Ingredients:
For the crust:
- 1 1/2 cups vegan graham cracker crumbs
- 1/4 cup melted coconut oil
- 2 tablespoons maple syrup
For the filling:
- 2 cups mashed purple sweet potatoes (cooked and peeled)
- 1/2 cup coconut milk (full fat)
- 1/2 cup maple syrup
- 1/4 cup cornstarch
- 1 teaspoon vanilla extract
- 1/2 teaspoon cinnamon
- 1/4 teaspoon nutmeg
- 1/4 teaspoon salt
Instructions:
- Preheat the oven: Preheat your oven to 350°F (175°C).
- Make the crust:
- In a bowl, combine the graham cracker crumbs, melted coconut oil, and maple syrup.

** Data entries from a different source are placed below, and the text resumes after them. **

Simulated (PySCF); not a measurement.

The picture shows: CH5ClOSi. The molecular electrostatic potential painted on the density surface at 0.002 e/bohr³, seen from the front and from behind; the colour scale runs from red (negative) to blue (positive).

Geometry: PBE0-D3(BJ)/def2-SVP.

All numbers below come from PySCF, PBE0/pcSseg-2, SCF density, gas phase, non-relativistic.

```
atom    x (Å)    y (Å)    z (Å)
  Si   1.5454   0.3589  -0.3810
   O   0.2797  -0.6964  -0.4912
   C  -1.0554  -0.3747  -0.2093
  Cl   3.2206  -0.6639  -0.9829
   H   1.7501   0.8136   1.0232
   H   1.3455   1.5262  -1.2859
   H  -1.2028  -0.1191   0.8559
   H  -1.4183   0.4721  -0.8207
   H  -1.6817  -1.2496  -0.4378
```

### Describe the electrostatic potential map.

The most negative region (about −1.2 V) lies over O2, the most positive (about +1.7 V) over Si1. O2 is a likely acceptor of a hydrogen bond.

- Press the mixture into the bottom of a 9-inch pie dish to form the crust.
- Bake the crust:
- Bake the crust in the preheated oven for about 10 minutes, or until it becomes golden brown. Remove from the oven and let it cool.
- Prepare the filling:
- In a blender or food processor, blend the mashed purple sweet potatoes, coconut milk, maple syrup, cornstarch, vanilla extract, cinnamon, nutmeg, and salt until smooth.
- Assemble the pie:
- Pour the sweet potato filling into the pre-baked crust.
- Bake the pie:
- Bake the pie in the preheated oven for 45-50 minutes or until the filling is set. You can test the doneness by inserting a toothpick into the center – it should come out clean.
- Cool and serve:
- Allow the pie to cool completely before slicing and serving. You can refrigerate it for a few hours to help it set further.
- Optional toppings:
- Top the pie with coconut whipped cream, chopped nuts, or a sprinkle of cinnamon before serving.